Some years ago, during a lapse in my better judgment, I was engaged to an artist. I lived in Japan, he spoke English, blah, blah blah. I had this sickness at the time, which I probably still have to some degree (come to think), whereby I thought that if I just tried sincerely enough to enter into his world, that he would do the same towards me, grow up, stop living in a fantasy world, and become a stable person with whom life would not be a total disaster.
Well, that didn't work.
But, I did glean at least one positive from my attempt. One day during Lent, I drew a picture as my Lenten meditation. I can't really draw worth (bleep), but it sure made that meditation stick with me. The particular verse I landed on was "give alms from what you have" which I think was being drawn from Luke 11:41, from the Jerusalem Bible. That particular phrase pierced me then, and it is piercing me again.
Since my first encounters with the Catholic Church, whenever I have heard someone talk about "the poor" or "giving to the poor," I've always had a puzzling reaction deep inside me. Almost without fail, these references have been to nameless, faceless "other people" that the speaker and the listeners are presumed to neither be, nor be like. Sometimes they have been specific other people, such a the beneficiaries of a special collection or some such. Maybe I am too poetic, but this has always rubbed me the wrong way.
Yes, I know that people have concrete physical needs for food, clothing and shelter, and that one need not live in a third-world country to experience that need. Yes, I know that monetary donations are an efficient way to get those needs met by apostolates and organizations that specialize in this.

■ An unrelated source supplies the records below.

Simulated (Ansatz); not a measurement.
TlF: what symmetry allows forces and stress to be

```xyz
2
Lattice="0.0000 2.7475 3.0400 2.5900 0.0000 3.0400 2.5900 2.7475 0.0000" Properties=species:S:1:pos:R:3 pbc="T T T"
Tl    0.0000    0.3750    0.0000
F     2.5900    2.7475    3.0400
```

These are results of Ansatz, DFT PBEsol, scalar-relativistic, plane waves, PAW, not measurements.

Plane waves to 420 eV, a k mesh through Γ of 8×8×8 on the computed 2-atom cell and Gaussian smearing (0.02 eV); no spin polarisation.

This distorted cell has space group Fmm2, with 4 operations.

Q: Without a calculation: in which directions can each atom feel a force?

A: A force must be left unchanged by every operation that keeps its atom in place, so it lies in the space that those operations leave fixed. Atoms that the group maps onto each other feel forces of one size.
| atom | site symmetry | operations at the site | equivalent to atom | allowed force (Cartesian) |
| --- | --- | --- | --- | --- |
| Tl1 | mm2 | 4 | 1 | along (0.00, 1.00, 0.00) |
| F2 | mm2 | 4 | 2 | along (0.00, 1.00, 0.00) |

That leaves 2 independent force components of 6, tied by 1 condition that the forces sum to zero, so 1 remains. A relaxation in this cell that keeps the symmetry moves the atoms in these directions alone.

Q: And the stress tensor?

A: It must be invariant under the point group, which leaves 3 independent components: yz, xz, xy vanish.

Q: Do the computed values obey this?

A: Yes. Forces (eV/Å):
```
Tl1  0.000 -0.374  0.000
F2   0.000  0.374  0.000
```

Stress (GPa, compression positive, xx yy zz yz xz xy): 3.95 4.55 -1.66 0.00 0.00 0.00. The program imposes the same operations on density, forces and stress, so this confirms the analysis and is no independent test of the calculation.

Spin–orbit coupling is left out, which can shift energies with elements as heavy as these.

But what about Western poverty? Remember Mother Teresa's claim that the West has the deepest poverty of all? If we are right in the thick of the world's worst poverty -- made of up loneliness, emptiness, of feeling unloved and unwanted, of lacking a living relationship with God, which is all that can fill these needs -- doesn't it seem that someone should at least mention it?
Today I stopped in a certain business, and an employee there was complaining loudly of her depressed and anxious state caused by one of her favorite characters on a certain TV show dying off. She went on to talk about how terrified she was of zombies, and how she had an escape plan for herself and her cats, should there be a zombie invasion. She appeared neither mentally imbalanced, nor to be joking. I would like with all my heart to believe that she was joking. But I left feeling I was witnessing a most painful poverty. I recognized the yearning for connection, as if it were scrounging through the scrap heaps for something of value there. And I was reminded again "give alms from what you have."
Jesus directed those words in Luke 11 to Pharisees who were so concerned with their religious observance that the real needs of others escaped them. But I think perhaps the real reason those needs escaped them is that they did not, could not feel their own poverty. They couldn't feel their own need, their own longing, their own desire for Love that the Messiah could have filled, had they recognized Him in their midst.
Giving alms seems to boil down to opening one's heart to another's need. To be "comfortable" with need, you have to get close enough to your own that you don't run away from it in fear, avoiding the mere thought of not being 100% self-sufficient. When I get close enough to my own need, I either collapse in despair, desperately try to cover it up and avoid it, or call out with faith to God and ask for grace and help.
Having received grace and help, God then calls me to give toward the needs of others. Giving alms as a Christian is about that. It is a witness to a living hope, one that has reached me and is now reaching beyond me.
It's not just about dropping $5 in a collection for nameless people so that I can pat myself on the back with a feeling that I've balanced some sort of world disparity. That's a fine place to start, though. To "give alms from what I have" I need to look constantly at what is in my own heart, my own hands. How can I incarnate that love today? And can I share it as a gift, without strings, never forgetting my own need?